Thoughts on D-Day

I’ve been sick all week and today was the first day I was able to go out into the real world. Honestly, until I was heading back from a meeting, it did not occur to me at all that today was D-Day. I only remember it when hearing someone say on the radio that today was June 6th and we should know what that day is. It then occurred to me that it was D-Day.

The speaker spoke on what happened and while we seem to know what happened, he really spoke on what happened. I found myself getting emotionally gripped as I drove and listened. I heard about what a great day this was in the history of the U.S. Military and in the history of the U.S. period. (Heck. Let’s just say the history of the world. D-Day changed everything.)

Eisenhower wasn’t sure the plan would succeed and they had had to cancel the plan several times because the weather wasn’t permitting. Some say there was divine providence at hand that day as the weather was working in favor of the allied forces. Who is to say indeed that the hand of God was not present and the U.S. Military was his means of eliminating this evil?

The speaker spoke about how it was said that even in training for the event that there were deaths. There were numerous deaths though as the soldiers were just landing on the shores. What was most chilling at this point was hearing about Point-du-Hoc. Here, U.S. Rangers scaled the walls being picked off one-by-one by the German guns at the top, but the Rangers kept coming until they reached the top and won.

I thought about that. How many soldiers kept climbing knowing it likely they’d never see their wives again in this lifetime? They’d never get to hug their children? They’d never share a drink with their friends again? They’d never get to see another sunrise or another sunset? To climb that wall was to be essentially a request to die.

And they did it anyway.

And they won.

A lot of them died of course, but they died knowing that someone behind them was going to go on and carry the fight on. Some of them might have gone knowing they were most likely bullet fodder and they didn’t have a chance of scaling that wall themselves. Apparently, they didn’t care. They knew evil had to be stopped and their desires put aside.

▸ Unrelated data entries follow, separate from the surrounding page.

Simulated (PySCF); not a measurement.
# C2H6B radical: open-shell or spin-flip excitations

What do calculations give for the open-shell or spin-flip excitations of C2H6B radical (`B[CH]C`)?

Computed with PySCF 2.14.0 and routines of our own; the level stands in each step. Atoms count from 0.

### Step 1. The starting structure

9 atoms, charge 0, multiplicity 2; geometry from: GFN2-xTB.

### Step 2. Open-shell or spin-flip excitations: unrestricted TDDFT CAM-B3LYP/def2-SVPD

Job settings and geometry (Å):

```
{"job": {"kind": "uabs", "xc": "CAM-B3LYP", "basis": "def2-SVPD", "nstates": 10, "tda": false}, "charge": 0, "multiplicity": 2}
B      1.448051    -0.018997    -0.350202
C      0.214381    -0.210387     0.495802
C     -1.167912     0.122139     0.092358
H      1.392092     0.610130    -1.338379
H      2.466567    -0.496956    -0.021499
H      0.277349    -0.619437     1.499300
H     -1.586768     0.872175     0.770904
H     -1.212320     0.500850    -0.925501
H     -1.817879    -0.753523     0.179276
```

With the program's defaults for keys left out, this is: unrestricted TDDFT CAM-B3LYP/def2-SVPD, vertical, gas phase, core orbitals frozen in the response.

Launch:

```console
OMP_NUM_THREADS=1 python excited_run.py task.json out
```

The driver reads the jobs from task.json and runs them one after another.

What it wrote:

I am not a pacifist, but I believe it was Patton who said “War is Hell.” I agree. It is something that I wish didn’t have to happen. I wish we didn’t have to lock people up in prison, but we do. I am proud of what happened 68 years ago today though. I have great support for our military forces and what they did to bring about the downfall of evil.

And I think we Christians can learn from that also. We can look at the sacrifices these men made. Granted, they died for a great cause, but the greatest cause to live and die for is the cause of Christ. If men are willing to go into known suicide for an earthly cause, how much more should we be willing to face all opposition for a heavenly one?

Men of D-Day! We salute you! If any veteran reads this, you have my salute! Thank you for being willing to die so that I could be free today.